Euro central bank may hold rates

The European Central Bank said Wednesday that volatility in the money markets has increased and it is prepared to “act accordingly,” a sign that it could lower its benchmark interest rate. The bank did not explain why it issued the statement, a surprise that caught markets off-guard on the eve of a meeting at which its top policymakers are expected to review rates. A few weeks ago, analysts said the bank could raise it benchmark rate from 4 percent but that view had changed more recently with most betting it would hold rates steady.

Mortgage insurer drops takeover bid

Mortgage insurer MGIC Investment Corp. abandoned its $5 billion bid to buy rival Radian Group Inc. on Wednesday, saying it was in each other’s best interest. Radian had vowed to see the deal through in August. But chief executive S.A. Ibrahim said on Wednesday he didn’t want to fight and needed to weather “an industrywide scramble to survive.”

Palm dumps derided Foleo

Palm Inc. has canceled plans to release a laptop-like gadget that was supposed to serve as a smart-phone companion, months after the product was announced and ridiculed by analysts. The Foleo, which had been slated to ship this summer, looked like a small notebook PC with a 10-inch screen, full-sized keyboard and Bluetooth and Wi-Fi capabilities. It ran on a version of the Linux operating system and did not have a hard drive. Analysts dissed the Foleo, questioning why consumers would want to carry yet another device.

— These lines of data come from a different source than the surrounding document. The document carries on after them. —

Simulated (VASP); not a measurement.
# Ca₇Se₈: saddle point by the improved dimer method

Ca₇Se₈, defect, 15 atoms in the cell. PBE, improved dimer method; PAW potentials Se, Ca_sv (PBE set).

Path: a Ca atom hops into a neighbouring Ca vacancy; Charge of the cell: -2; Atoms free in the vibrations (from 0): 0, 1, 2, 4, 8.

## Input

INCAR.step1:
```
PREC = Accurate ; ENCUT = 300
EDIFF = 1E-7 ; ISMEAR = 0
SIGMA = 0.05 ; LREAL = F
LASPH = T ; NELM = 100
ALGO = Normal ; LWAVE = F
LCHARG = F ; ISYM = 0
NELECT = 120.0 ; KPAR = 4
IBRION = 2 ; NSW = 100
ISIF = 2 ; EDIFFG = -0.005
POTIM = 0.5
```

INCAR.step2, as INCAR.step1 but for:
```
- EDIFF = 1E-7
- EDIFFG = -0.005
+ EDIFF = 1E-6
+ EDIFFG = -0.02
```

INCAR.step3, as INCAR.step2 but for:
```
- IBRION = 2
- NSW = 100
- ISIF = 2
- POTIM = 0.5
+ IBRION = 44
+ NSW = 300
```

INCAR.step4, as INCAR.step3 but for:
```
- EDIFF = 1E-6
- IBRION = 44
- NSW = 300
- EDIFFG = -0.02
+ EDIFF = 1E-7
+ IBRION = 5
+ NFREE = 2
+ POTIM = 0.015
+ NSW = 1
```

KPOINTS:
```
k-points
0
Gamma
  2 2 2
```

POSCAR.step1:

Lawyers allege BP caused explosion

The deadly explosion at BP PLC’s Texas City, Texas, plant was a result of unsafe working conditions caused by the oil giant’s appetite for profits, an attorney for four workers said Wednesday in a trial stemming from the 2005 accident. An attorney for BP told jurors that the oil company didn’t knowingly put workers at risk. The March 23, 2005, explosion killed 15 workers and injured more than 170 others. Lawyers allege BP ignored routine maintenance, overworked employees and failed to install safer equipment.